Thing is, not everyone is a die hard fan. Developers on Gnome, by definition, are, but outside of that, customers are going to go with what works. And that's not Gnome. Customer's don't care that the UI slowness in version 1 was caused by X, and UI slowness in version 2 was caused by Y. There was UI slowness, which made it unusable, and, well, now they're using XFCE or OS X or Windows. It doesn't matter that there was a bug and it was fixed a year ago. The problem is that there was a bug a year ago, and that particular customer is gone and can't be recaptured - they've got a solution that works and they're not looking to switch to a different one. Especially one that has a history of problems.
This site asks for 1.5 Go of ram https://ubuntugnome.org/, Ubuntu 20.04 asks for 4 Go of ram. Compared to the 30 Mo for IceWM in the article (apple to oranges, I know, but still 3 orders of magnitude), or the 300 Mo for KDE. The author also notes that since XFCE switched to GTK3 they use more resources. That seems to be plenty of basis in reality. Perhaps you mean something else by "resource intensive"?
Keep in mind that the 1.5 GB number is the total amount of RAM you need to have a good time using the operating system, not the amount consumed by the window manager alone. Even OP consumes just about a gigabyte of RAM with all the programs on their Raspberry Pi.
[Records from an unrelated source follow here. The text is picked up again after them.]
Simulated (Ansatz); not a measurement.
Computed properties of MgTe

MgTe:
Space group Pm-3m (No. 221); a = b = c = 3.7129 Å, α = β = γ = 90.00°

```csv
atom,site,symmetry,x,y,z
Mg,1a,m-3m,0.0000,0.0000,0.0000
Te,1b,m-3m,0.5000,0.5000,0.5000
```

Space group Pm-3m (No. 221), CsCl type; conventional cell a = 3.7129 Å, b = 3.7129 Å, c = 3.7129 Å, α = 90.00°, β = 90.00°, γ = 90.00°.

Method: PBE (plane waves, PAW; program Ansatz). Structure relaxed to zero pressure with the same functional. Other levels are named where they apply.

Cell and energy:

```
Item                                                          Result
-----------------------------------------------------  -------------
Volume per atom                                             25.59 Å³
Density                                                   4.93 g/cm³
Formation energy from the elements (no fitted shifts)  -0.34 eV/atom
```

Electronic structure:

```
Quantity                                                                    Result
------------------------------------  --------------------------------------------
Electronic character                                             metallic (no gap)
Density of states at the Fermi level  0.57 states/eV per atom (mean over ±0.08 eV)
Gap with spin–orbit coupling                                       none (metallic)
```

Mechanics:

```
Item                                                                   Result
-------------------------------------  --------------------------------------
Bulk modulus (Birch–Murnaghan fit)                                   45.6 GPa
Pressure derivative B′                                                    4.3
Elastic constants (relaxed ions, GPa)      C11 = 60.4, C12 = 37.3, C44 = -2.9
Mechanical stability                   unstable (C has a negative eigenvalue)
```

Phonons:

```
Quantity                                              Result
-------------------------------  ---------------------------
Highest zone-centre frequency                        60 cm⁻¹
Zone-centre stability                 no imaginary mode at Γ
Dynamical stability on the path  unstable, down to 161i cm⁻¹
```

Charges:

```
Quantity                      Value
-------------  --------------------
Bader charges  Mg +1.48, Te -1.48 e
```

That's not to say GNOME _isn't_ resource intensive -- it is, especially when compared to desktop environments that were either written to be lightweight or written 30 years ago -- that just isn't the best way to measure it.
> Keep in mind that the 1.5 GB number is the total amount of RAM you need to have a good time using the operating system, not the amount consumed by the window manager alone.
That's why I said apples to oranges initially, but you're right, I could have clarified that part.